The school is one of a handful across the country that serves as a safe haven of sorts for students from the 15 US states where undocumented residents face significant barriers to getting an education at a public university, such as having to pay out-of-state tuition or not being permitted to enroll at all. Students from these states have been welcomed by ECSU, where they can access scholarships funded by TheDream.US, and find a unique institutional support system that's heavy on one-on-one advising and personalized assistance.
Michel Valencia, a first-year student majoring in psychology, says that growing up in Bridgeport, Conn., where very few of her friends or classmates were undocumented, she didn't often talk about her status. Here, it's a different story.
“When I first came here, I wasn’t expecting to meet a lot of people...who are undocumented,” she says. But “it’s like a whole big community. I feel more [motivated] to tell my story because there are a lot of people like me.”
Support for undocumented students at ECSU comes from the top down: the university's president, Elsa Núñez, has been an outspoken advocate for DACA. Shortly after Mr. Trump's Sept. 5 announcement that he would rescind the policy, school President Núñez led a rally in support of DACA students on campus.

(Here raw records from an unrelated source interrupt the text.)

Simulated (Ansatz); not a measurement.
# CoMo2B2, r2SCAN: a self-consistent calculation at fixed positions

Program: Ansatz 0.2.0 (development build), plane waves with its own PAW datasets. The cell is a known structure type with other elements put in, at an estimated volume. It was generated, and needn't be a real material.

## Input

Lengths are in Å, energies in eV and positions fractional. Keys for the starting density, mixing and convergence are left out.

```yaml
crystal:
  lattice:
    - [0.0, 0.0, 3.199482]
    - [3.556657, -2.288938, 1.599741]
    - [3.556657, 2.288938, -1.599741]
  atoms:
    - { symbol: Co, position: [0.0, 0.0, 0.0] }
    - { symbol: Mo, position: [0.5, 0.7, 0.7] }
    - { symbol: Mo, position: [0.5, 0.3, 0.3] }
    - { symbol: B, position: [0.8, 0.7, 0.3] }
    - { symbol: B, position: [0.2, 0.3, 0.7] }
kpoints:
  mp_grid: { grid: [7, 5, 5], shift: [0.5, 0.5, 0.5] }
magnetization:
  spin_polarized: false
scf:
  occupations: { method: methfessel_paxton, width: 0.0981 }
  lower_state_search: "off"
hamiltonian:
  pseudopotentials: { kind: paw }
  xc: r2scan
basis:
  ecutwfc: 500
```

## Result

Still, not all DACA students at the school are forthcoming about their status, even – or, in some cases, especially – as the policy has become more politically controversial, says William Bisese, director of the school’s Academic Services Center, who advises students in the scholarship program.
Among the undocumented students at the school, there's a wide range of beliefs, opinions, and approaches to the situation, Mr. Bisese says, noting that the population contains both Democrats and Republicans; activists and those who would rather stay out of the political fray entirely.
Enilse Ramirez, a junior at ECSU, has never really considered staying out of politics as an option.
Unlike some of her classmates, Ms. Ramirez has years of experience advocating for undocumented Americans, and has long been open about her own status. Between earning her associate’s degree and resuming her education at ECSU, Ramirez worked as a paralegal at an immigration law firm in her native Kansas City, Mo., where she found that being forthcoming about her own undocumented status helped the clients she worked with feel more comfortable.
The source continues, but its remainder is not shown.